Toyota's electric adverts spark confusion claims

Toyota is in the spotlight over the way it advertises its hybrid and electric vehicles. (HANDOUT/TOYOTA)

Regulators in Australia and around the world are being urged to take Toyota to task over the way it advertises hybrid vehicles.  

The US-based group, Eko, issued the call on Tuesday, claiming an analysis of Toyota websites in 23 countries showed the company used terms such as "electrified" and "electric" in its advertisements in ways that could mislead consumers. 

The group's report found a website dedicated to Toyota "electrified" vehicles had yet to list any battery electric cars, including its first that is due for release in Australia in February. 

But a Toyota Australia spokesman said consumers understood its advertisements for hybrid vehicles and argued electric vehicles could not "be the automotive industry's only answer to climate change". 

The report from Eko, titled Electrifraud, analysed 25 of Toyota's websites across 23 countries in January, including Australia.

It found Toyota's websites repeatedly used words including "electrification" and "electrified" on pages that featured hybrid, plug-in hybrid and hydrogen fuel cell vehicles, which the group claimed was an attempt to "capitalise on growing electric vehicle demand to sell more polluting vehicles".

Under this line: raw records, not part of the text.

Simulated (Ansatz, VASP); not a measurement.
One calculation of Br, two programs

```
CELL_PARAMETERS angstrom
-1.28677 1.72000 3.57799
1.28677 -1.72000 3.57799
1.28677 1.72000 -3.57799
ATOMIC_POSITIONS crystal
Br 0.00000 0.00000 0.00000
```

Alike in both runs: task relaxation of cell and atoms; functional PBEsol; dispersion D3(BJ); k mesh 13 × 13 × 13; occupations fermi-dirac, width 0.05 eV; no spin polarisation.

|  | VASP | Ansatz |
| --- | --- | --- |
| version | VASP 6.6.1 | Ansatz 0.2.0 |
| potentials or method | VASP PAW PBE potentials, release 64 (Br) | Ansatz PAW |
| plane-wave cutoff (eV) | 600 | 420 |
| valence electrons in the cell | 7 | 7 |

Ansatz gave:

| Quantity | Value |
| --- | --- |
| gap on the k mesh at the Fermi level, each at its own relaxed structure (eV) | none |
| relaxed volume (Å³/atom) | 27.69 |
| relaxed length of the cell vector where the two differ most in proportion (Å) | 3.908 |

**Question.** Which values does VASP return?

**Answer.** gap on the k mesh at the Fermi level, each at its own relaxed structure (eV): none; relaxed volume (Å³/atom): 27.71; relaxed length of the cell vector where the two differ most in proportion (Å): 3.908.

Toyota's first electric vehicle, the bZ4X.
Toyota's first electric vehicle, the bZ4X, will be released in Australia in February. (Jennifer Dudley-Nicholson/AAP PHOTOS)

The report alleged the metadata on some Toyota websites had "misled Google's AI into conflating hybrids with electric vehicles" and resulted in incorrect search results.

Its authors noted Toyota's "electrified" website had yet to list the company's first battery electric vehicle, the bZ4X, and instead featured only hybrid and hydrogen cars. 

Eko campaigner Eoin Dubsky said the analysis proved the company was "greenwashing" advertising campaigns and called on Toyota to end "bait-and-switch tactics" to sell hybrid vehicles.

"Toyota simply has to change," he said. 

"Transport accounts for around 20 per cent of global carbon dioxide emissions ... (and) about 75 per cent of this is from road transport."

The report called on regulators including the including the Australian Competition and Consumer Commission, European Commission, UK Advertising Standards Authority and US Federal Trade Commission to investigate Toyota for inappropriate marketing and called on the ACCC to "urgently investigate the complaint about misleading advertising" filed by Greenpeace in March 2023.

The complaint made seven claims about Toyota's advertising, alleging its plans to reach net-zero by 2050 were misleading and that its hydrogen-powered cars should not be classified as "low-emission vehicles". 

A Toyota Australia spokesman told AAP the brand had chosen to back hybrid vehicles as cars "for the masses" because they were cheaper to produce than electric cars, used less petrol than traditional vehicles and would not put significant strain on mineral resources.

"Battery electric vehicles cannot be the automotive industry's only answer to climate change now," he said.

"Toyota hybrid-electric vehicles can make a positive impact by lowering (carbon dioxide) tailpipe emissions compared with equivalent petrol-only vehicles."

Toyota remained the top-selling vehicle brand in Australia in 2023, selling more than 215,000 new vehicles, according to the Federal Chamber of Automotive Industries.